This one will surprise some people on a cosy games list. Red Dead Redemption 2 has gunfights and outlaws and a story about the end of the American frontier. It is not, on paper, a gentle game. But ignore the story missions. Ride out at sunrise. Watch the weather change across a valley so beautiful it stops you mid-gallop. And tell me that isn’t repair.
I found this version of RDR2 by accident. I was supposed to be doing a mission. Instead I rode to a cliff edge and watched the sun come up for ten real-time minutes. I’ve been playing it that way ever since.
What it is
An open world game set in the American West in 1899. There’s a story about an outlaw gang in decline, and it’s brilliant, but that’s not why it’s here. It’s here because the world itself is breathtaking. The weather systems. The light. The way a horse moves through tall grass at dawn. You can fish, camp, photograph wildlife, and ride for hours without touching a mission.

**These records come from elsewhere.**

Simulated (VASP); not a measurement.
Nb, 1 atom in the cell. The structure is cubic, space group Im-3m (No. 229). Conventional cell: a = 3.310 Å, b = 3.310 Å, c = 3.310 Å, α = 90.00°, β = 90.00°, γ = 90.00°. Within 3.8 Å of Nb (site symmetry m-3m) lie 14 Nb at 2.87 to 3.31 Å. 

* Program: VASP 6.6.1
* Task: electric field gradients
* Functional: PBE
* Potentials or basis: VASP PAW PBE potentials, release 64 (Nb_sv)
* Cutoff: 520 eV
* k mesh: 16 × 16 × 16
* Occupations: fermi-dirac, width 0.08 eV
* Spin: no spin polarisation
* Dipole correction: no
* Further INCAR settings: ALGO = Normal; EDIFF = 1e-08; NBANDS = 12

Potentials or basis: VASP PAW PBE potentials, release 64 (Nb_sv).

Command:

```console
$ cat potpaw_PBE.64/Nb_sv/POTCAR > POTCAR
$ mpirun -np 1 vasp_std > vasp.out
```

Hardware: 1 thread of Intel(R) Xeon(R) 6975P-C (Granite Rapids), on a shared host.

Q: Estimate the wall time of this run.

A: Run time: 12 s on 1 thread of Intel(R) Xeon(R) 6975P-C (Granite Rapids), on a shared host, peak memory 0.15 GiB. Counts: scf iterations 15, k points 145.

Available on PC, PlayStation, and Xbox.
Why it helps when you’re running on empty

Sometimes repair looks like letting yourself feel something vast. RDR2 gives you that. The world is enormous and unhurried if you let it be. Find a cliff edge at sunrise. Watch the weather change. Fish in a river. Camp under stars. It’s not traditionally cosy, but it’s restorative in a way that catches you off guard. Beauty does that sometimes.
For when you don’t need gentle. You need space. And something to feel.